Jewish World Review June 24, 2004 / 5 Tamuz, 5764
Editors of Merriam-Webster's Collegiate
'Abnegate' and 'abdicate'; 'feet of clay'; 'difugalty'
The other day I heard a TV commentator speak about a politician who had ``abnegated her responsibilities to her voters'' while in office. I had always thought the word was ``abdicate'' until I discovered that ``abnegate'' and ``abdicate'' are two different words. Is there any real difference between them?
G.O., Tacoma, Wash.
Generally speaking, both ``abdicate'' and ``abnegate'' can be defined as ``to give up; relinquish.'' However, ``abnegate'' can also be used to mean ``deny'' or ``renounce.'' To ``abdicate'' something means to relinquish it formally; the verb is typically used with a position of power as its object. This is why we might speak of a king or queen who has abdicated the throne.

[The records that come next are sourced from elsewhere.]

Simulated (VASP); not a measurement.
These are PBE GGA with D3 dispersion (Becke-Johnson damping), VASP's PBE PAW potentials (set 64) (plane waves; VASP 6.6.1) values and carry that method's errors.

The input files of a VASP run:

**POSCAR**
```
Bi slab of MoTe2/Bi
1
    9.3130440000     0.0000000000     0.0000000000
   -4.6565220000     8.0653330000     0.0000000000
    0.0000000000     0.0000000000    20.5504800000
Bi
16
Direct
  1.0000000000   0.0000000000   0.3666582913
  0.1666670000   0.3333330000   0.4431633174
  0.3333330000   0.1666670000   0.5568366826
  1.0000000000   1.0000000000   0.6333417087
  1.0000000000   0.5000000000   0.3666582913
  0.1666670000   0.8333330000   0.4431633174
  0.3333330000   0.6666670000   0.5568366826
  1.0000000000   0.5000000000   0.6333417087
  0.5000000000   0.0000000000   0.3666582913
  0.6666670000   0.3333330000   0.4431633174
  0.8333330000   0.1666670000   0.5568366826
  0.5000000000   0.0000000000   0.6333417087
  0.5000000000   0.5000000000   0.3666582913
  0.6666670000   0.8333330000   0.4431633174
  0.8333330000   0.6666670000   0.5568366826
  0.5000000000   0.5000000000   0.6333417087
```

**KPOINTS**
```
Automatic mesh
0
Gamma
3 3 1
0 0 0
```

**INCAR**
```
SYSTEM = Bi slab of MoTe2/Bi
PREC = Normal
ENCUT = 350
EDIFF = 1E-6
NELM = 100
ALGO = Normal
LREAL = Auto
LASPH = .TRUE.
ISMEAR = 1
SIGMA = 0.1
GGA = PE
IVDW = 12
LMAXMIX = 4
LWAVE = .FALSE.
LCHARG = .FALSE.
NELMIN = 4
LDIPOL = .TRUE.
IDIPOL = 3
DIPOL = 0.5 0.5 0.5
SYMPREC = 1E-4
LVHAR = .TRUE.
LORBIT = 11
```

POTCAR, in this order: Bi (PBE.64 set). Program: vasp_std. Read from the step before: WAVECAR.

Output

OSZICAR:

``Abnegate'' is most often used in the context of a less official duty or responsibility instead of an official position or title. A person who has abnegated his or her responsibilities has neglected to attend to them, but no official position is given up as a result. One can also abnegate a right or privilege by voluntarily giving it up, as when a defendant abnegates his or her right to hire an attorney. Additionally, ``abnegate'' can mean to refuse to recognize something, such as a god or belief.
I've never been able to figure out the phrase ``feet of clay.'' Does it mean someone is inept and uncoordinated, or is it similar to the phrase ``cold feet''?
D.B., Newark, N.J.
Neither, actually. ``Cold feet'' means ``apprehension or doubt strong enough to prevent a planned course of action.'' The phrase ``feet of clay'' means ``a flaw of character that is usually not readily apparent.'' It has nothing to do with uncoordination or ineptness, although a person who had clay feet would certainly lack agility.
This is a case where knowing the origin and history of a word or phrase helps in understanding and remembering its meaning.
The phrase ``feet of clay'' comes to us from the book of Daniel. King Nebuchadnezzar dreams of an image having a head of gold, breast and arms of silver, belly and thighs of brass, legs of iron, and feet partly of iron and partly of clay. In the dream, a stone crushes the vulnerable feet causing the statue to fall and crumble. The prophet Daniel interprets this dream as a vision prophesying the collapse of Nebuchadnezzar's empire at the hands of an invincible kingdom created by G-d that will destroy all other kingdoms.
It is from the Biblical story that we get this phrase symbolizing the basic human weaknesses that prevent invincibility and perfection.
I've occasionally heard the word ``difugalty.'' I'm unsure about the spelling, never having found it in any dictionary. (It sound like ``die-FEW-gul-ty.'') I believe it means an anomaly, an inconsistency or something that is not readily explained. What can you tell me about this word, starting with whether it's a real word?
P.E., Huntsville, Ala.
If a necessary condition for being a ``real'' word is entry in a dictionary, then the word about which you inquire is not real. Even the most comprehensive of the dictionaries in our editorial library has no trace of it. In all other respects, however, the word you've come across is certainly ``real,'' although it is not an established part of the vocabulary of standard English.
``Difugalty'' apparently originated as an ignorant or playful mispronunciation of ``difficulty.' It has a long history of use in humorous or jocular speech. Since the term is largely limited to oral use - there is little written evidence - its spelling shows considerable variation, from ``defugalty'' and ``defewgelty'' to ``diffucalty'' and ``diffugalty.'' And since the word has no standard written form, pronunciation also varies, from the example you give to ``dih-FYU-kuhl-tee.'' You are unlikely to see the word anytime soon in any but the most complete dictionaries (or, perhaps, in those recording slang or dialectal use), but ``difugalty'' persists in oral use.